All I’m trying to say is that if we can provide a mathematical proof for example that a certain process produces |cdf(x) - x| < eps(x) and eps(x) is small enough everywhere, we should accept that as a uniform random generator. Basically I think that’s a good criterion for deciding that we have a good generator. I personally think a good eps for the whole space is probably about 2^-40 or better. I also personally think that if there are a few quirks in there that are on the order 2^-30 it’d be acceptable, especially if it reduces the error in other places (like for example debiasing would be OK with me even if it produced some kink somewhere provided it’s an understood and documented kink and doesn’t affect practical simulations KS tests after an hour on one core for example)
I’m just saying I’m planning to set up a Quarto document that can assess this question empirically as well and be provided as a document other people can run and produce simulation evidence that the simulation WORKS the way we say it does. This provides both assurance against bugs and assurance that people can do certain kinds of computations with singularities that they can verify without having to write the verification code. I don’t recommend it as continuous integration test.
I think it would be an interesting question as to what happens if we propose algorithm A which is fast, generates say on a grid of N=32 and has a sufficiently simple algorithmic description that it can be proven to have say 1.5*2^(-32) as an upper bound for the error in the cdf everywhere on [0,1), and then in 5 hours of computation there’s another RNG say B which is even slightly faster for the rand! case for example, has no such easy manual verification procedure, but after the 5 hour computation the KS test rejects A and doesn’t reject B as a uniform RNG in the left tail… It’ll become a question at least worth documenting and so that’s what I’m doing, providing a way to document the tradeoffs.
To make it clear, the reason we should care about the left tail independently of the whole range is precisely because of the way floats work almost all the floats in (0,1) are near 0, half of them are below ldexp(1.0f0,-64) or so.
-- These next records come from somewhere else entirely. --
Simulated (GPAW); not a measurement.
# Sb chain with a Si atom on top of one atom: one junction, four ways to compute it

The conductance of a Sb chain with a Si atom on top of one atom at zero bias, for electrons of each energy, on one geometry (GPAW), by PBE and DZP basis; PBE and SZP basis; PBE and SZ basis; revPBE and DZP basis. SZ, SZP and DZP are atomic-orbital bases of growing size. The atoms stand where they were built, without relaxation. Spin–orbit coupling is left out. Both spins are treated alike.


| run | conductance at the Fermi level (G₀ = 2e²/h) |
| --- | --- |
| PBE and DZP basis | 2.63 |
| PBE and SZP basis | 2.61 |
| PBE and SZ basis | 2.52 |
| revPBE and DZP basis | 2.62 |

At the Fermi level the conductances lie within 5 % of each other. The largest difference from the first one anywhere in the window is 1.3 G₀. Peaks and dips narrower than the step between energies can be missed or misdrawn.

The relevance of the smallest values becomes less important as probabilities at 2^-110 are unobservable on computers in our universe, but 2^-40 is not, it only takes around 0.3 hours on a single core, so it’s a coffee break.
In any case, even if we choose a generator that fails some of these tests, it could be fine but perhaps after all this discussion there’s a DetailedRandom.jl package you can use if you’re interested in increasingly detailed numbers, and having a testing document that can compare them could be valuable for those people.